Dinsmore has served as deal counsel to Lexmark in more than 10 transactions, including the acquisition of Perceptive Software, Inc., Lexmark’s first acquisition in the enterprise software industry, and the divestiture of Lexmark’s inkjet business.

General Representation

I have been involved in the formation and growth by syndication, bank financing, zoning and other legal relationships with Towne Properties since its inception in 1961.

Counseled a SaaS company through a complex merger

We served as deal counsel in advising our client, a software-as-a-service provider that serves the construction industry, through a complex reverse triangular merger involving an industry competitor and a private equity firm. Genstar Capital, a private equity firm that focuses on investing in software and technology companies, purchased our client iSqFt and another SaaS company that serves the construction industry, BidClerk. The transaction enabled Genstar to create an integrated company to fully serve the software, data and technological needs of the commercial construction industry. We worked on behalf of our client to navigate through every step, through initial due diligence to negotiating terms with Genstar and BidClerk and closing the transaction, The transactions will enable our client to significantly strengthen their platform of services and meet the evolving needs of their customer base.

Strategic Acquisition of Workflow One for $218 Million by Standard Register

The opportunity, and the ability, to grow is an important factor in the success of any business, especially in an increasingly-competitive marketplace. We advised Standard Register, formerly one of the world’s leading providers of printing and business communication solutions, throughout their purchase of Workflow One, a print management and distribution company. The value of all consideration and financing totaled in excess of $350 million.

Purchase of New $22 Million Headquarters Facility for Wright-Patt Credit Union

Wright-Patt Credit Union, Inc. (WPCU) is one of the largest credit unions in Ohio, with nearly $2.5 billion in assets and 25 branches operating in the Greater Dayton area. With the company continuing to grow in service to nearly 250,000 members, they sought a new headquarters facility, wanting to add more space and resources but still maintain their home in the region. We served as project counsel to help WPCU efficiently secure a new facility that nearly doubled their square footage and positioning them for the future.

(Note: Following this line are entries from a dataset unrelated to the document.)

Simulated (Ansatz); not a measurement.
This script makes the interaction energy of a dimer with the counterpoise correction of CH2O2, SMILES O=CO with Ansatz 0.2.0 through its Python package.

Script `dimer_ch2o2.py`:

Our client had already discovered a facility owned by a prominent development company. The facility was originally constructed to be the home of a global IT company specializing in government contract work that had since consolidated their operations. We drafted a letter of intent to purchase, performed due diligence on the site, ensured the facility was in compliance with environmental statutes and regulations, and drafted the purchase and sale documents for the $22.75 million facility.

Only four months had passed from the time WPCU expressed an interest in moving to the close of the sale. The purchase agreement also provides our client access to a state of the art data center in the new facility, resulting in a substantial cost savings. The data center was originally constructed to support IT work contracted by the federal government and will now provide WPCU with access to technological resources that enhance members services.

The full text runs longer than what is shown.